1986 honda prelude 1.8 dual carb

Discussion in 'Prelude' started by kristine1972, Oct 1, 2005.

  1. kristine1972

    kristine1972 Guest

    where are the freeze plugs located and how do you know if one is bad?
    kristine1972, Oct 1, 2005
  2. It would be hard to describe the location of each, but knowing if one is bad
    isn't hard.

    First, the only reason I've ever seen one go bad is by corrosion from using
    tap water in the cooling system. That is bad news because it causes
    widespread corrosion. If you remove the radiator cap (engine cold) and run
    your finger around the inside of the radiator neck there your fingertip
    should come out with no trace of rust. No rust = probably not freeze plug

    As for the freeze plugs - when one fails, a hole will have corroded through
    it, usually at the edge. Sometimes it will produce only a drip, but more
    often it is anywhere from a trickle to a flood of coolant. Once you see the
    coolant leaking, it's time to get a flashlight and stick your face into the
    greasy areas to follow the coolant back to the source. With a little bit of
    luck you will find it is actually coming from an end of a hose.

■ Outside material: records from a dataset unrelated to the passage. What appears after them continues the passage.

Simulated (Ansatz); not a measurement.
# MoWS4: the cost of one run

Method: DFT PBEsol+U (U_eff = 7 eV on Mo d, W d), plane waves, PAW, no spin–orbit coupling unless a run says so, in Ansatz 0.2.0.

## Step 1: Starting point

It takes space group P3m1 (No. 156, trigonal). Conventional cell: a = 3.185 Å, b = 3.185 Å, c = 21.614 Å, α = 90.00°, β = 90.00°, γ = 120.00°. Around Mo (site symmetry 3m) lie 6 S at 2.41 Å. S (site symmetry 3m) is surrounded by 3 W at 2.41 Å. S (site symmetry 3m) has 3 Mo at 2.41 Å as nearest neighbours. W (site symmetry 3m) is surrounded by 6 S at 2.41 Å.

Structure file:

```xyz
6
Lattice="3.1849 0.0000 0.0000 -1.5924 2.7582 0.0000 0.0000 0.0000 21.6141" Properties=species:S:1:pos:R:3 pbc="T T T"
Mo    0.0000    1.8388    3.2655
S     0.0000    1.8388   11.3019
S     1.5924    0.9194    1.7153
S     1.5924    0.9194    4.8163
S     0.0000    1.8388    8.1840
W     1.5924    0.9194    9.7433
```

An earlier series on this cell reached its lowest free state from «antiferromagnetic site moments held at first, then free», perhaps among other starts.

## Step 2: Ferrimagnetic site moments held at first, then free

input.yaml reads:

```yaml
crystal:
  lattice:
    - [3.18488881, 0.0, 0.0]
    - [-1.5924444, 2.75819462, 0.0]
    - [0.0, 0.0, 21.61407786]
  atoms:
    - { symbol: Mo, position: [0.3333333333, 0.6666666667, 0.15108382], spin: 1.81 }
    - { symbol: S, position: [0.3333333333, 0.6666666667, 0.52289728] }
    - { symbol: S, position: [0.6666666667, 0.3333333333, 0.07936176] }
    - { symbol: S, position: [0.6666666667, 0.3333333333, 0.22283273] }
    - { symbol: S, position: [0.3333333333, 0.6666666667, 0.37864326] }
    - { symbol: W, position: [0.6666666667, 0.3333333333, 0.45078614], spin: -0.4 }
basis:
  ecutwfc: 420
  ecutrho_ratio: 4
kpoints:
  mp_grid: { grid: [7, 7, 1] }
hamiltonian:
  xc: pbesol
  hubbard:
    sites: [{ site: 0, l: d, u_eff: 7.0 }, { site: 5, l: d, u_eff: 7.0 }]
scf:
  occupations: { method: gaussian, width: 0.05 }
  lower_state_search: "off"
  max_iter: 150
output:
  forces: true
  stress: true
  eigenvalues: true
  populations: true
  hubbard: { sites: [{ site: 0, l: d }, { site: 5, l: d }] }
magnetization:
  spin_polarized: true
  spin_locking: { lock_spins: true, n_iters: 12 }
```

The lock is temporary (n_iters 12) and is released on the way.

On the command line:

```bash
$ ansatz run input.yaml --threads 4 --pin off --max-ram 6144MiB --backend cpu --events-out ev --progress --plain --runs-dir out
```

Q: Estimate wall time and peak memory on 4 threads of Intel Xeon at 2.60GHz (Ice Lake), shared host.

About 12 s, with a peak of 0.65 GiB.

    Replacing freeze plugs is a real headache. It's easy once you get enough
    room to swing a mallet, but very often that means removing the engine. Don't
    even think of using stop-leak products to try to patch a leaking freeze
    plug - not only will the rusted part of the plug continue to crumble and
    thwart the stop-leak, the rust in the system will conspire with the
    stop-leak to block areas where there should be flow and still allow leaks
    where there should not. I have successfully used a desperation technique,
    though. If you have identified a leaky freeze plug, you can: (1) drain the
    system, (2) clean the depression in the freeze plug with Scotch-brite and a
    cleaner like Simple Green to remove both grease and water-soluble deposits,
    (3) after it dries, apply a liberal amount of putty type steel filled epoxy
    to the inside of the freeze plug. If you aren't familiar, they are shaped
    like shallow flat-bottomed cups with an inside diameter about the size of a
    quarter. What you are aiming to do is to cover the hole by extending the
    epoxy from the bottom of the cup up all the sides to the rim, where the
    corrosion hasn't hit yet. This isn't foolproof, because sometimes the leak
    is actually not through the plug but around it. Still, it is cheap, fairly
    permanent, and about the easiest thing to try. Don't worry about making the
    plug hard to remove if/when the time comes - they are removed by placing a
    punch (okay, everybody really uses a screwdriver) in one edge and whacking
    it with a mallet to knock the plug sideways. The epoxy won't get in the way
    of that at all. Warning - don't remove a plug unless there is room to use
    the mallet to seat a new one! If you do, count on removing the engine to get
    to it.

    Whatever it is, don't ignore it. Loss of coolant can warp the head and cause
    you a lot of grief. If a hose end is leaking, don't mess with tightening it.
    It's a safe bet the hose is old enough to merit replacement anyway, and this
    should alert you to the possibility of needing other hoses. Any that are
    bulging at the end or are hard or squooshy (technical term) need to be
    replaced as soon as you can get it done. Putting it off often becomes
    forgetting about it, at least in my personal experience.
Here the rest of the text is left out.